The Earthbound portion of the story is set in Anywhere, USA. Little Milo (Seth Green) doesn’t like taking out the garbage. When his mom gives him a firm, but effective talking to, she unwittingly becomes a Martian overlord’s first choice as the model mom for the nanny bots that raise that planet’s young’uns. When she is abducted Milo hitches a ride, determined to rescue his mom from the alien invaders.
Richard Crouse: Mark, I think WALL-E is the pinnacle of science fiction for kids, but after seeing Mars Needs Moms ... I still feel that way. It’s not really sci-fi anyway, it’s more action-adventure in zero gravity, and a pretty good one, but despite some good animation it didn’t feel memorable to me. What did you think?

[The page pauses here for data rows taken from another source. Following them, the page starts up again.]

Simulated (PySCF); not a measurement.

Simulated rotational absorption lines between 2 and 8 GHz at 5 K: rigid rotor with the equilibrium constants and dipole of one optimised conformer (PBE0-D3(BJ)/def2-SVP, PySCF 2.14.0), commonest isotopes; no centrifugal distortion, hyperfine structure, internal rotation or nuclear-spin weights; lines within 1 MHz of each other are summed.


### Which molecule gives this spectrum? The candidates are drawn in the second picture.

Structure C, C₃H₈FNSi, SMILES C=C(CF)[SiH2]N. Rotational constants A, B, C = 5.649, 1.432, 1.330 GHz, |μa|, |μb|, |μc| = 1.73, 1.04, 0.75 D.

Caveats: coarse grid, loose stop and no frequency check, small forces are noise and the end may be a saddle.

Mark Breslin: Well, Richard, I dreaded seeing it. To fully appreciate this picture, you have to be an eight-year-old boy, and my inner child ran away from home a long time ago. But I was pleasantly surprised — and a bit angry. The poster and title indicate that that the movie is a comedy for little kids. But it’s not. Parents of very young children should be aware that it is an action-adventure, as you say, with themes about kidnapping and abandonment, and some scary chase scenes.
RC: I, too, dreaded having to sit through this, a feeling that didn’t go away until the story really kicked in around the half-hour mark. The Earthbound portion of the movie bored me silly but once the movie hits Mars it perks up. The female Martians look like E.T.’s younger sisters and the animation is terrific. I think it will appeal to eight- or nine-year-olds, but as you say, anyone younger than that might find it a bit intense.
MB: I got into it as well. But I must say the animation unnerved me. It’s getting to the point where the human characters looked creepily all too real, especially in longshot. On the other hand, it’s nice to see John Candy working again. Richard?
RC: I can only half agree with you on the animation. I thought the backgrounds on Mars were spectacular, kind of 2001 by way of Triumph of the Will and Brazil, but, for me, the character animation fluctuated. Milo’s mom had a not quite human feel about her, but Milo and his friend Gribble look amazing. And you’re right about John Candy, I couldn’t help but think that Dan Fogler’s Gribble is the part Candy would have played if this film was made in 1990.
MB: Animated movies often entertain children and their parents in different ways and on different levels, but in this movie the pop culture references of the Pixar films or of Shrek are nonexistent. But I must admit I did laugh when Gribble’s mechanical dog threw up nuts and bolts.